Reputation: 25032
Given an original table in Athena that is similar to this contrived example below:
Original Table:
a | b | cmsmessage | c |
---|---|---|---|
... | ... | {"asset": {"metadata": {"item": [{"key": "author", "value": "Rob"}, { "key": "id", "value": "123"}, {"key": "version", "value": "1"}]}}} | ... |
... | ... | {"asset": {"metadata": {"item": [{ "key": "id", "value": "456"}, {"key": "author", "value": "John"}, {"key": "version", "value": "3"}]}}} | ... |
... | ... | {"asset": {"metadata": {"item": [{"key": "version", "value": "2"}, {"key": "author", "value": "Sally"}, {"key": "id", "value": "789" }]}}} | ... |
I am trying to create a View from the stringified JSON in the cmsmessage
column:
Desired Resultant View:
id | author | version |
---|---|---|
123 | Rob | 1 |
456 | John | 3 |
789 | Sally | 3 |
As you can see in the "Desired Resultant View" I'm essentially wanting to extract the data from each object of the item
array based on the value of the key
value.
[{"key": "author", "value": "Rob"}, { "key": "id", "value": "123"}, {"key": "version", "value": "1"}]

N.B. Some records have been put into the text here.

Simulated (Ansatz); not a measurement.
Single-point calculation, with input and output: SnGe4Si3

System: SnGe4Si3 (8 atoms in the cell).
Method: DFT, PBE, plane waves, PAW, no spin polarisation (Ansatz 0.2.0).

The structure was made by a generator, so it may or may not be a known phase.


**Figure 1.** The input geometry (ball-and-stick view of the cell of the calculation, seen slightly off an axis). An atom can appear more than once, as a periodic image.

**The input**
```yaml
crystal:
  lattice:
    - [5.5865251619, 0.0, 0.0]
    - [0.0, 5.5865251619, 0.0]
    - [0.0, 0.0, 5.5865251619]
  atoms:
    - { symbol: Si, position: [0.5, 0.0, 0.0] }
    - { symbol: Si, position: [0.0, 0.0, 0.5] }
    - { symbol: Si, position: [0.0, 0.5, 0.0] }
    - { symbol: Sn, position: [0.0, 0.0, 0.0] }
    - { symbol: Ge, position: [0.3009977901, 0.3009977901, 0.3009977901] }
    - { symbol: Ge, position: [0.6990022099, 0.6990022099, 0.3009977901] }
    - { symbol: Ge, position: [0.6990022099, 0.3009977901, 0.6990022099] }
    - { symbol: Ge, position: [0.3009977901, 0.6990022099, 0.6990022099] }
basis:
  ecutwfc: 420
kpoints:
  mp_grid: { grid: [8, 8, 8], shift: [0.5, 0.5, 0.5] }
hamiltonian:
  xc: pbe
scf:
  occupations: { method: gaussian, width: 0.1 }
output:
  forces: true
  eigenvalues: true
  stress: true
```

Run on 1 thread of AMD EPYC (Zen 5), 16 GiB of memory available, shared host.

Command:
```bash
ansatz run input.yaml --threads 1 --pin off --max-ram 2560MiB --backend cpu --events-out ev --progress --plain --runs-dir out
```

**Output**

I've seen/tried various examples that access items in an array by index, e.g. [0]
such as the examples in Athena docs. However the index position in the array may vary given the json/string in the cmsmessage
column of the original table.
My Failed attempt:
Below shows my failed attempt:
WITH dataset AS
(
SELECT *
FROM (VALUES
('{"asset": {"metadata": {"item": [{"key": "author", "value": "Rob"}, { "key": "id", "value": "123"}, {"key": "version", "value": "1"}]}}}'),
('{"asset": {"metadata": {"item": [{ "key": "id", "value": "456"}, {"key": "author", "value": "John"}, {"key": "version", "value": "3"}]}}}'),
('{"asset": {"metadata": {"item": [{"key": "version", "value": "2"}, {"key": "author", "value": "Sally"}, {"key": "id", "value": "789" }]}}}')
) AS t (cmsmessage)
)
SELECT
json_extract_scalar(objArray, '$.key') as _keys,
json_extract_scalar(objArray, '$.value') as _values
FROM dataset
CROSS JOIN UNNEST(CAST(json_extract(cmsmessage, '$.asset.metadata.item') as array(json))) as t (objArray)
Upvotes: 1
Views: 79
Reputation: 143003
Arguably the easiest option would be using json_query
which has better support for JSON path syntax:
SELECT json_query(cmsmessage, 'lax $.asset.metadata.item[*]?(@.key=="id").value') AS id
, json_query(cmsmessage, 'lax $.asset.metadata.item[*]?(@.key=="author").value') AS author
, json_query(cmsmessage, 'lax $.asset.metadata.item[*]?(@.key=="version").value') AS version
FROM dataset;
Should work for Athena engine version 3 which is based on Trino.
For version 2 you can achieve similar with array manipulation.
Upvotes: 1